Allstate Corp. paid $700 million in cash plus approximately $310 million tangible book value of the acquired entities to acquire Esurance and Answer Financial Inc. The company paid goodwill of around $368M for a business that spent $1.02 for each dollar premium collected. Also, the company has incurred huge costs in the process of integrating Allstate and Esurance. As a result, the company spent about $1.22 and $1.20 for each dollar premium collected in 2011 and 2012 through Esurance.

Although critics would argue that Esurance is a failed acquisition, I see this as a strategic alternative that would pay off in the long term. Allstate's core business, which is the standard auto, is not expanding - written premiums were flat at $15.7M for 2012 and 2011. GEICO and Progressive took the majority of the auto share through their decade long online platforms, which attracted the young customers who don't value agent interaction. Hence, Esurance fills this gap for Allstate by having an online platform that would not only help in gaining new customers, but also prevent the existing customers from switching to other brands. Esurance is indeed generating faster revenue growth for the company - the auto premiums written have increased from $181M in 2011 to $1B in 2012 and already $342M generated in Q12013. So, Esurance acquisition is helping boost the top line growth in auto for Allstate. Also, the company plans to offer homeowners lines (such as renters insurance) online by bundling the auto and home products.

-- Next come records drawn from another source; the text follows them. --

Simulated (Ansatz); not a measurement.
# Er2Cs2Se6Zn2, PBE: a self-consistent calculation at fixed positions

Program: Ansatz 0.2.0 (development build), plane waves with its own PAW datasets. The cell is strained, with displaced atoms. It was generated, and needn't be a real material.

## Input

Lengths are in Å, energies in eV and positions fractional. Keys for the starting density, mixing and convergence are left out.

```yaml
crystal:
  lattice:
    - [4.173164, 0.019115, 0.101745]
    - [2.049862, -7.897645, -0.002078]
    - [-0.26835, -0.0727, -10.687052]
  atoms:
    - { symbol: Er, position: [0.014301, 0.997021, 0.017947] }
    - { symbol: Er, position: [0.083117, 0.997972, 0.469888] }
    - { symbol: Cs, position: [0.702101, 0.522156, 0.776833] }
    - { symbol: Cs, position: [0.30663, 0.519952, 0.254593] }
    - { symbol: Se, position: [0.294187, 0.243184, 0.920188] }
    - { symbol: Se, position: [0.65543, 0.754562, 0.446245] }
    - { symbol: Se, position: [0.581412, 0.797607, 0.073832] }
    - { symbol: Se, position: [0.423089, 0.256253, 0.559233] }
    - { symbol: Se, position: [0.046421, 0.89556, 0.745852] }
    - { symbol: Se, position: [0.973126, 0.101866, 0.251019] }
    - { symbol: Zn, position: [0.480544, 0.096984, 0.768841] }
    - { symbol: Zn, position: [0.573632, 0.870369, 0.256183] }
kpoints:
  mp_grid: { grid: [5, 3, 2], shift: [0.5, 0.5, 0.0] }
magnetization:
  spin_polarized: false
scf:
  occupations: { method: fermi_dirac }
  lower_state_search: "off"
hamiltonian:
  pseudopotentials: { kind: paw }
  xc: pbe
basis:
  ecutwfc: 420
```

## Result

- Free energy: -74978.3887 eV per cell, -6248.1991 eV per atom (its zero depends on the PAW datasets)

But, the key challenge for Allstate is to improve the combined ratio of its Esurance division. The expense ratio is about 43% for 2012 and 2011. The majority of the costs incurred by the company in integration are the marketing expenses in promoting Esurance as an Allstate company. These costs will have to reduce in the near future. Moreover, administrative expenses of running online division are way lower compared to those of exclusive agencies where the agents' commissions takes up significant portion of overall expense. So, we could expect the expense ratio to be at par or even lower than the Allstate brand ratio of 25%. By sharing the superior underwriting capabilities of Allstate, Esurance could also improve its current loss ratio of 78%. Importantly, I believe that Allstate could increase the premium pricing of Esurance once it establishes enough customer base, just like its competitors (Progressive) who have increased the online premium rates. (Rising customer churn rate due to increased online premium prices could be a risk in this strategy). So, in the long term, I expect Esurance to make narrow profits and contributing to the bottom line growth as well.